Here’s a closeup of that gallery from the quiet morning picture above:
It turns out I was wrong about the traipsing part; the gallery isn’t one in most conventional senses of the term, merely a window display that can’t be browsed from inside. I guess that’s what “A View from the Outside,” the Joseph Kosuth work that introduced the conversion of the butcher shop in 2001, meant. I have to admit that went right over my head.
I was also disappointed by the gallery’s size. The space is tiny, representing only a small portion of the original shop, which is mostly used as storage space for the museum; I snuck a peek in later, and found the onetime thriving business piled with boxes and files. As for the art, when I visited, a small abstract sculpture was on display. I’m afraid I couldn’t fathom its connection to Freud, neither to his theories nor to his life.

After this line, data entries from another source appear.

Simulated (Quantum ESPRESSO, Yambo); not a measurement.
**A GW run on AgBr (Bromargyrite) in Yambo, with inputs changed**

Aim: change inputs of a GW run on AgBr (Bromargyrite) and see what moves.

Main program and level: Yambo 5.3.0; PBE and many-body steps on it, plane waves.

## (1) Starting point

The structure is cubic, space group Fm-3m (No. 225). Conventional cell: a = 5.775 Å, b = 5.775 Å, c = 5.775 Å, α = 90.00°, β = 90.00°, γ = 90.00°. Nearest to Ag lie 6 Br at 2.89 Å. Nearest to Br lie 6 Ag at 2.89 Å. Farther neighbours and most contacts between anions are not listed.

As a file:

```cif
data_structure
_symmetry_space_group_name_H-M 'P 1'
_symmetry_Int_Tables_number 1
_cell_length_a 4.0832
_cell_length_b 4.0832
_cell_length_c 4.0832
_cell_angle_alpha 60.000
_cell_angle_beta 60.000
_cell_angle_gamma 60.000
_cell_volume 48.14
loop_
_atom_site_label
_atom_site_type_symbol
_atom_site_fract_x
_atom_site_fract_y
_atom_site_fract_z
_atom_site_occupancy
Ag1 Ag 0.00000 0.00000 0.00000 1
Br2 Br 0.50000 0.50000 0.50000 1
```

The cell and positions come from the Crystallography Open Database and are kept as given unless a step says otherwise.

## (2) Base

All in all, I was feeling pretty obtuse.
I realize it’s virtually impossible to see the sculpture, or much of anything else, from the picture below, another not-so-successful attempt to capture the space without reflection. If you look carefully, however, you can see me shooting the picture, and also see the building across the street.
More Kornmehl Property—And Claims to Fame
It’s a significant building, as it turns out: #18 Berggasse also belonged to Siegmund Kornmehl.* I don’t know that he ever lived there; I have only seen documents proving that he was forced to sign over ownership to the building at the same time as he signed over the butcher shops–more on that in a minute. Siegmund and his wife, Helen, didn’t have any children. After they war, they adopted their niece, Stella Schmerling (daughter of David, whom I mentioned earlier as one of the two witnesses to my grandparents’ wedding), in order to get the properties back for her and her family. They were not very successful.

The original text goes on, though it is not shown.